In May 1996, Sovereign Financial Services Ltd, a subsidiary of Sovereign Assurance Holdings Ltd, by then “approximately 47.2% owned by offshore investors”, received OIC approval to buy up to 100% of S.H. Lock (NZ) Ltd, a subsidiary of S.H. Lock Consolidated Ltd of the U.K.

Azimuth Consultants bought out by Intelligroup of the U.S.A.

Intelligroup Inc of the U.S.A. has approval to acquire the Azimuth Group. Locally owned and independent, Azimuth was one of the country’s best respected information technology management consulting groups. The acquisition, for $29,756,370, includes Azimuth Holdings Ltd, Azimuth Consulting Ltd, Azimuth Corporation Ltd, and Braithwaite Richmond Ltd. The vendors are David Anthony Stott and Alexander Wilson, each with 50%. The OIC reports that

“… the Azimuth Group provides business planning and management consulting services and information delivery services to a wide ranging client list of multi-national, national and regional organisations in both the private and state sectors. Intelligroup states it wishes to expand its Australasian and Asian operations. … the proposed acquisition will provide Intelligroup with a strong New Zealand base with additional offshore operations in Australasia and Asia. … the acquisition will also complement the existing operations of Intelligroup in Australasia and Asia and will provide a significant broadening of the locations from which Intelligroup will be able to offer its services.”

Reuters reports that Azimuth has a staff of about 100 (most of them highly experienced and qualified), while Intelligroup employs over 1,300 people around the world (Press, 1/12/98, “NZ consultancy sold”, p.26).

Land for forestry

  • Jan Van Rees, a Dutch national who resides eleven months of the year in Indonesia, has approval to acquire 20 hectares on the corner of State Highway 2 and Te Wera Road, approximately 5km west of Matawai and 76km from Gisborne. He is buying it from Longbow Forestry Ltd of Aotearoa for $116,387. It is part of larger (330 hectare) property called The Te Kapu Tree Farm which Longbow has divided into 32 lots for sale. Van Rees is buying lots 12 and 13. P.F. Olsen and Co. Ltd is supervising the development of the block and managing the forestry operation on a day-to-day basis. In August 1998, a resident of the U.S.A. received approval to acquire eight hectares in the same scheme, for $44,700

  • Southland Plantation Forest Company of New Zealand Ltd, ultimately 51% owned by New Oji Paper Company Ltd, 39% by Itochu Ltd, and 10% by Fuji Xerox Co. Ltd, all of Japan, has approval to buy 107 hectares of land at Wilks Road, Southland for $179,011 for forestry. As usual with its purchases, all forestry activities will be conducted under contract by South Wood Export Ltd of Japan.

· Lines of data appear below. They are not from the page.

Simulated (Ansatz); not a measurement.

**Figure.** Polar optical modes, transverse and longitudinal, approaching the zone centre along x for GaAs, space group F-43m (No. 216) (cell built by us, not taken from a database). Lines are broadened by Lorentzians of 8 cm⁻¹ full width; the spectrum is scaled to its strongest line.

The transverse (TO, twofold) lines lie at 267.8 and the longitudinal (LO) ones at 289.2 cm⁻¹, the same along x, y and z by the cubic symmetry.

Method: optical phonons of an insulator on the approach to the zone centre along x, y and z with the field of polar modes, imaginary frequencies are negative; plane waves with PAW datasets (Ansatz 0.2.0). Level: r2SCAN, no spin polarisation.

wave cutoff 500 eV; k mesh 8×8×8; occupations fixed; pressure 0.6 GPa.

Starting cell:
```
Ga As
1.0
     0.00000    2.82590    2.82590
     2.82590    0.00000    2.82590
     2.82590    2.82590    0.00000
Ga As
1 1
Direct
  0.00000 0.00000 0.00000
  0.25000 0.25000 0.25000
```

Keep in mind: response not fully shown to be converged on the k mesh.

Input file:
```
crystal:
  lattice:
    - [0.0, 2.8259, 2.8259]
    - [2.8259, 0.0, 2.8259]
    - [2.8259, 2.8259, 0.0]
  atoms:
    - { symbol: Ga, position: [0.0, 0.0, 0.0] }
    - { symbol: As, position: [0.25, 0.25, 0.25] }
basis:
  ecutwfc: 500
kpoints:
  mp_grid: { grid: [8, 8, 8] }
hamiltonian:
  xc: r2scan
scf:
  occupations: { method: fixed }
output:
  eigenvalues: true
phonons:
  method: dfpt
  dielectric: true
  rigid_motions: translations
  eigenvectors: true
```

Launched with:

Refusal reversed: sale of Maruia land to Canadian approved

In June 1998, Leroy Downs Ltd, owned by Joseph Asch, a citizen of Canada, had an application to acquire land for deer farming in Canterbury refused. It was “not considered to be in the national interest”. Most other details were suppressed.

Without further explanation, that refusal has now apparently been reversed. Leroy Downs Ltd has approval to acquire 82 hectares of land at West Bank Road, Maruia, Canterbury, which adjoins conservation land, from P. R. Quedley for $365,000. It will be used for deer farming with another block of land at Maruia already owned by Asch. That land is 133 hectares and its purchase was approved by the OIC in February 1995, for $485,000, via the holding company Lichfield Nominees No. 37 Ltd.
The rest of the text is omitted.